Kidner accepts the scientific evidence in support of evolution. On the other hand, he is a thoroughly evangelical scholar; accordingly, he maintains that Adam was a real, historical human being.
Palaeontology … depicts a species fashioned over perhaps a million years or more into the present human form, showing the outward characteristics of modern man upwards of twenty thousand years ago, not only in his bodily structure but in his practice of making tools, using fire, burying his dead, and, not least, creating works of art comparable with those of any period. Even at this remote time the apparent forerunners of our chief racial groups seem to be distinguishable, and the species had already spread widely over the world, displacing another type of hominid, "Neanderthal Man", whose own relics, rough as they are, indicate that tools, fire and burial had been in use for long ages before this. On the other hand, the first known signs of pastoral and agricultural life and, later, of metal working (e.g. by hammering copper or meteoric iron [Gen. 4:19-24]) are much more recent, appearing in the Near East, on present evidence, somewhere between the eighth and fifth millennia BC at earliest.

How the two pictures, biblical and scientific, are related to each other is not immediately clear. … The latter may need the whole range of literary genres to do it justice, and it is therefore important not to prejudge the method and intention of these chapters.

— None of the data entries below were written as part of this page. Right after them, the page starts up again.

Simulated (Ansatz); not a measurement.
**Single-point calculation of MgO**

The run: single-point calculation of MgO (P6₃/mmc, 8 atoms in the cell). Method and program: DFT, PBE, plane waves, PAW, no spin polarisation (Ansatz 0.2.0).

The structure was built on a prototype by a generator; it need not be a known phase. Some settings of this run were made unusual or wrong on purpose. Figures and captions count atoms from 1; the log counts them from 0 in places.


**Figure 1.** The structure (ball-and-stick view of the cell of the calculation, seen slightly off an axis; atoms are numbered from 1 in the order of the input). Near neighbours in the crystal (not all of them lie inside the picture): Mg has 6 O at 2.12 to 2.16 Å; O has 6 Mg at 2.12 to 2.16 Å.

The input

Other scriptures, however offer certain fixed points to the interpreter. For example, the human race is of a single stock ("from one", Acts 17:26); again, the offence of one man made sinners of the many, and subjected them to death (Rom. 5:12-19): and this man was as distinct an individual as were Moses and Jesus Christ (Rom. 5:14). Others too are counted as individuals in the New Testament: e.g., Cain, Abel, Enoch, Noah. These guidelines exclude the idea of myth … and assure us that we are reading of actual, pivotal events. (pp. 26-27)
As asserted in the title of this post, evolution is true and Adam is historical — those are Kidner's twin convictions.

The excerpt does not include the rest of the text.